Claremont McKenna College announced Monday that it is punishing seven students -- five with suspensions -- for their role in blocking an audience from hearing a speech by Heather Mac Donald in April.
The Claremont McKenna protest is among those highlighted by many observers who say that some students in American higher education have become intolerant of views with which they disagree. In the case of Mac Donald, those protesting say that her views on criminal justice are racist -- a charge that she denies -- and that her views justified their protest.
As was the case at Middlebury College, where Charles Murray was prevented from speaking in March, a public appearance (with a scheduled question-and-answer period) turned into a live stream without an audience after the protests blocked the original events from going on as scheduled.
Many have been watching to see how the two colleges would punish those who blocked the speeches. Students at both campuses videotaped and photographed their protests -- posting the images to social media -- so plenty of faces were visible. Middlebury announced in May that a total of a total of 74 students had been found to have violated college policies and were punished as a result. Those punishments fell short of suspensions.
At Claremont McKenna, three students were suspended for a year, two students were suspended for a semester and two students were placed on "conduct probation." About 170 students participated in the protest that blocked Mac Donald from speaking to an audience. But many of those students were from other colleges in the Claremont system, and while Claremont McKenna referred their cases to their institutions, it does not have jurisdiction over those students. So comparing Middlebury and Claremont McKenna, the latter punished far fewer students, but the punishments were more severe.
A statement issued by the college said that the blockade of the speech site "breached institutional values of freedom of expression and assembly."
College officials have said since the incident that students had every right to protest Mac Donald, but not to prevent those who wanted to hear her from doing so. In Monday's statement, the college included the specific policy students were found to have violated. That policy bans "actions which disturb or disrupt the personal safety, peace or well-being of the community or any community members, or which disturb or disrupt the normal functions of the college (including actions which interfere with maintaining order on campus)."
Three students faced disciplinary hearings but were found not to have violated college policies.
The college said that the different punishments for the seven students were based on "the nature and degree of leadership in the blockade, the acknowledgment and acceptance of responsibility, and other factors."
Reports have circulated that one of those suspended participated in commencement this spring. A college spokeswoman said she could not be specific on the issue due to privacy policies, but she released this statement: "We cannot comment on sanctions for graduating seniors; however, we can say how the college would approach a situation in which a senior has fulfilled all of the academic requirements for graduation, participated in the commencement ceremony and received a degree, but is still undergoing a conduct and investigation process. In cases of findings of responsibility and suspension for any such student, the formal date of the degree would be suspended until such time as the student served the suspension period."

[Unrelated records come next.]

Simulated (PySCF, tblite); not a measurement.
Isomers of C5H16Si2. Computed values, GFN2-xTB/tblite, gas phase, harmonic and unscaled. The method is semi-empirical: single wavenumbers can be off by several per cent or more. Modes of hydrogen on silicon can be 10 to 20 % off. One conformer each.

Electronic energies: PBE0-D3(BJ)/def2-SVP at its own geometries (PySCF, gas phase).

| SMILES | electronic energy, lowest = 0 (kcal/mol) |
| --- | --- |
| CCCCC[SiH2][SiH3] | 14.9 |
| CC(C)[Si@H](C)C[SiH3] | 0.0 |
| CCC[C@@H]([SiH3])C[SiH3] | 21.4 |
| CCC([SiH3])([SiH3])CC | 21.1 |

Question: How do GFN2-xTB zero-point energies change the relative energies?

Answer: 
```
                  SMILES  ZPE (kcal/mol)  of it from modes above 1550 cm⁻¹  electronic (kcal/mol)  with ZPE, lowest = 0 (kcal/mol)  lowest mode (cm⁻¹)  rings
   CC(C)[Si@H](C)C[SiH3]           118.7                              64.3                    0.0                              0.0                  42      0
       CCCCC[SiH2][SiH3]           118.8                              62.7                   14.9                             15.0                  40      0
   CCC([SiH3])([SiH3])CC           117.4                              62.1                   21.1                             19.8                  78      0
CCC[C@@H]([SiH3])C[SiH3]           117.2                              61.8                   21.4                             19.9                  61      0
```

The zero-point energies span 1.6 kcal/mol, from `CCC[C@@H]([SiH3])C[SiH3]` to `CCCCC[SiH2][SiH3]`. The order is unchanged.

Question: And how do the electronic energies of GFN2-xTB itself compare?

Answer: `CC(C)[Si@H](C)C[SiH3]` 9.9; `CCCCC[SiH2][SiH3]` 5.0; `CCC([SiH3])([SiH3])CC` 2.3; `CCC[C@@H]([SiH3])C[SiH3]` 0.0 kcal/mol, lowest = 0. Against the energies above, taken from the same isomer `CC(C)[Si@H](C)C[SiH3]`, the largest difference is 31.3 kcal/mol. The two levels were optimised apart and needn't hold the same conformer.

Some supporters of the students accused the college of treating them unfairly. The college statement said that "efforts to politicize and interfere with this process had no influence on timing or decisions. Students had an opportunity to be heard, pose questions, ask for further investigation and raise objections throughout the process. The independent panel of three (one panelist each from the faculty, staff and student body) determined their findings of responsibility on a preponderance of video and photographic evidence and a limited amount of witness testimony."
The statement from the college also said that it "must continue to invite the broadest array of speakers on the most pressing issues of the day. Our faculty must help us understand how to mitigate the forces that divide our society. Our students must master the skills of respectful dialogue across all barriers. Our community must protect the right to learn from others, especially those with whom we strongly disagree. And Claremont McKenna College must take every step necessary to uphold these vital commitments."
Nana Gyamfi, a lawyer with the group Justice Warriors for Black Lives, has been advising the students who faced charges. She called the college's actions "completely outrageous" and said that the students were being punished by the college "to intimidate and to bully" them.
She said that the protest was “warranted” because of Mac Donald's views. "This particular person is a person who has expressed her antagonism toward Black Lives Matter" and "has been giving excuses for extrajudicial killings of black people," she said.
Gyamfi said that Mac Donald’s free speech was not limited in any way, in that she was able to give her talk online. "What free speech rights did the students prevent? Did they jump up in her speech? Did they grab her and pull her aside? She could talk all day long." Asked about the students who wanted to hear Mac Donald, Gyamfi said that "there is no right to hear someone speak."
The real issue, Gyamfi said, is that Claremont McKenna is not committed to diversity. "They need to understand what it means to be diverse, that it's not about having a quota of marginalized people to say 'we have black people' and 'we have brown people.'" Real diversity is about "creating safe spaces" where students feel respected. She said that Claremont McKenna's leaders should enroll in a course she teaches at California State University, Los Angeles, called Race, Activism and Emotions if they want to understand how it was wrong to permit Mac Donald to be scheduled to give a lecture on campus.
That Mac Donald has criticized the Black Lives Matter movement is not in dispute. Mac Donald, a fellow at the Manhattan Institute, attracted controversy after the 2016 publication of her book The War on Cops. In the book, she criticizes the Black Lives Matter movement and says criminals have been "emboldened" by the scrutiny of police shootings. She writes that police are the single group in society protecting black people from "criminals and gangbangers" and that the police deserve more support, not more scrutiny. She says that she is not racist and in fact is an advocate for black people who live in neighborhoods that are unsafe due to crime.
In an interview Monday after the punishments were announced, Mac Donald said that she was "glad some students were being held responsible" and that some of the punishments were significant. She noted that many more students who participated appear unlikely to be punished. She also said that she appreciated that Claremont McKenna leaders have spoken out about the value of free speech.
But Mac Donald added that the idea that her views on Black Lives Matter would justify a protest to block her from speaking was "an amazing proposition," and a dangerous one. Even if Black Lives Matter was a worthy organization, which Mac Donald offered as a hypothetical with which she disagrees, "I don't know how one could begin to justify an argument that any social movement is beyond criticism."
She also reiterated her view that students need to ask questions about Black Lives Matter. The organization and its supporters, she said, "show indifference to the thousands of black lives taken every year by street crime."